Button Man: A Novel
“Andrew Gross is in top form with this beautifully haunting novel that mixes history seamlessly with fiction. . . . an epic journey of struggle, hope, death and life. Riveting to the very last page.”
In the early 1900s, the brothers Rabishevsky—Morris, Sol, and Harry—grew up poor and rough in a tiny apartment on Manhattan’s Lower East Side, until the death of their father thrust them into having to fend for themselves and support their large family.
Morris may be the youngest, but he’s also the toughest and most intelligent of the three brothers, despite dropping out of school when he was barely 12 years old. He lands a job apprenticing himself to a garment cutter in a clothing factory, Majestic Garment Company. The owner, Menushem Kaufman, offers the young lad some advice:
“So, what’s your name?” Mr Kaufman peered at him. He closed the leather-bound accounting book he’d been paging through, filled with columns of numbers.
“Morris Rabishevsky,” the boy answered, dressed in knickers and a brown hand-me-down sweater.

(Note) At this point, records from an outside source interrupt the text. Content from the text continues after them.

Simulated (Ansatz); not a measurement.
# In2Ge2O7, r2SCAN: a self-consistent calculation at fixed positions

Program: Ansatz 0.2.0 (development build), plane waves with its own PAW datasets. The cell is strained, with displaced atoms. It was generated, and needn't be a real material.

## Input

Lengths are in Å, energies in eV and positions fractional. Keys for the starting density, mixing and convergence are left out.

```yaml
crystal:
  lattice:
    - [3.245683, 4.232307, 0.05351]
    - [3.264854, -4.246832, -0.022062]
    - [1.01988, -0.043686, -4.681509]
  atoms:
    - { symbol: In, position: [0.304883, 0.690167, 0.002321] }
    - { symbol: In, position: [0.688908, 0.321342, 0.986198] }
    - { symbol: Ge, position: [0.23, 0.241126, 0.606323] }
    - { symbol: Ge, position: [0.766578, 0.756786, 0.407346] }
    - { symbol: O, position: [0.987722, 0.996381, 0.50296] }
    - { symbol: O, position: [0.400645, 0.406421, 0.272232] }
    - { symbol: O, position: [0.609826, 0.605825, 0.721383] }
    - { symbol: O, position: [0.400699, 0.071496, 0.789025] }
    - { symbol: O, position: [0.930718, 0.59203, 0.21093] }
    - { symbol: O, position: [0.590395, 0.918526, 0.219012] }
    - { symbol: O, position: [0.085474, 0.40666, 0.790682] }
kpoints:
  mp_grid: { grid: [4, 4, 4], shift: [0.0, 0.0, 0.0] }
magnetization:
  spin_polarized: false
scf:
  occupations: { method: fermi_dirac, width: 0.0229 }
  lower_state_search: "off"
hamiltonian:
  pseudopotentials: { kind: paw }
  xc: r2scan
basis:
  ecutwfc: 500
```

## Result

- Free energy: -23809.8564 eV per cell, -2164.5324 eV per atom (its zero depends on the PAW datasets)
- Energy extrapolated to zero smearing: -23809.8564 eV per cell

“Rabishevsky. That’s a mouthful.”
Morris is finally persuaded to drop the name Rabishevsky and adopt the name Rabb for smoother verbal transactions. Rabb’s ambitions soon become limitless, and pushing a brush about the floors isn’t part of those ambitions. He’s stomached poverty for too long and doesn’t like its bitter taste one bit. He watches how things are done in the factory, but believes he can do them better, faster. And he does, excelling in all that comes his way. However, a tiny paycheck might be okay for most of the workers, but not Morris. He has plans. Big plans. And nothing and no one will stop those plans.
From there on in, he steadily climbs through the ranks at the factory until at 21 and the owner retiring, he takes over the factory, convincing brother Sol the accountant to come work with him. Eventually the entrepreneurs start their very own business, The Rabb Brothers, and with numerous contracts with big chain stores, Rabb Brothers grows and grows.
Harry, however, is a different kettle of fish. He was left scarred by a family tragedy, and fell in with a gang of criminals as a teenager. He refuses to be lured away from the glamour, the power, and the money that has come from his association with Louis Buchalter, whom Morris has battled with since his youth and who has risen to become the most ruthless mobster in New York.
New York Special Prosecutor Thomas E. Dewey seeks Morris’ cooperation in destroying Buchalter and the mob, but for Morris and that could mean his business, along with his dreams, might perish in the process. He remains undecided.
However, as fate would have it, when Buchalter sets his sights on the unions that staff the garment makers’ factories, Rabb decides he can no longer fence-sit. A fatal bloody showdown is inevitable, pitting brother against brother.
Andrew Gross is in top form with this beautifully haunting novel that mixes history seamlessly with fiction. Button Man is an epic journey of struggle, hope, death and life. Riveting to the very last page.